Ambisonic is a remarkably concise and complete framework and has a firm following (see for community stuff). The emergence of high bandwidth audio media, such as DVD and the current digital cinematic audio systems, there have been high hopes among the ambisonic folk that one of the formats would allow ambisonic encoding as an option. Indeed, the lossless packing and framing format (Meridian Lossless Packing (MLP)) used in DVD Audio has such an option. Sadly enough, content is not yet available.

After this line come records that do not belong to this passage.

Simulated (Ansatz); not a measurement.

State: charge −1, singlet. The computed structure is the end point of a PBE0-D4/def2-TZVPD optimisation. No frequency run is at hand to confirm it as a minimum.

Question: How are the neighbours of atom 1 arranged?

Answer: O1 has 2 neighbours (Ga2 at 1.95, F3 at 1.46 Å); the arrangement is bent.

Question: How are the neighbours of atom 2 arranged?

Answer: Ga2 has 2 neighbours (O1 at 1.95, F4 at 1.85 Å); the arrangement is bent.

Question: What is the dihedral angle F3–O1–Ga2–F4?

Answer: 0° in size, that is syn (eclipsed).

Since the beginning of the ambisonic movement in the seventies there has been a shortage of channels which can be used to reliably transmit the four discrete high quality channels needed for ambisonic B‐format. Hence a number of compatibility formats have been developed, going under the banner of UHJ. Basically, these are hierarchical matrix based encodings for the B‐format signal which admit varying levels of compatibility with the full 3D model of the ambisonic framework. Three channels suffice for 360° horizontal surround, two channels do it for a 180° frontal soundstage and 2.5 channels (one half bandwidth channel in addition to a genuine stereo pair) provides a degree of perceptual improvement over the bichannel setup. These compatibility encodings have all the advantages of a precisely defined transmission format and are quite compatible with conventional stereo transmission (stereo material decodes nicely on an ambisonic rig and UHJ played over a conventional stereo setup constitutes just a wider than usual stereo sound). The newest addition to the family of compatibility encodings are the G and G+2 family signals encodings intended for transmission over the prevailing cinema sound distribution formats. These utilize 5.1 channels, a number common in digital surround setups, to encode a three channel UHJ signal. The coding makes the signal enjoyable over a standard 5.1 setup but still enables recovery of the three UHJ signals for an orthodox horizontal ambisonic decoding. Adding a further discrete channel (dropping, for instance, the LFE channel and using a full bandwidth extension instead) we directly arrive at a signal playable over both 5.1 channel surround and, with proper decoding, arbitrary B‐format capable equipment. The +2 part substitutes a two channel UHJ encoding for the stereo mix often transmitted alongside a 5.1 channel surround signal (e.g. on DVD and LaserDisc).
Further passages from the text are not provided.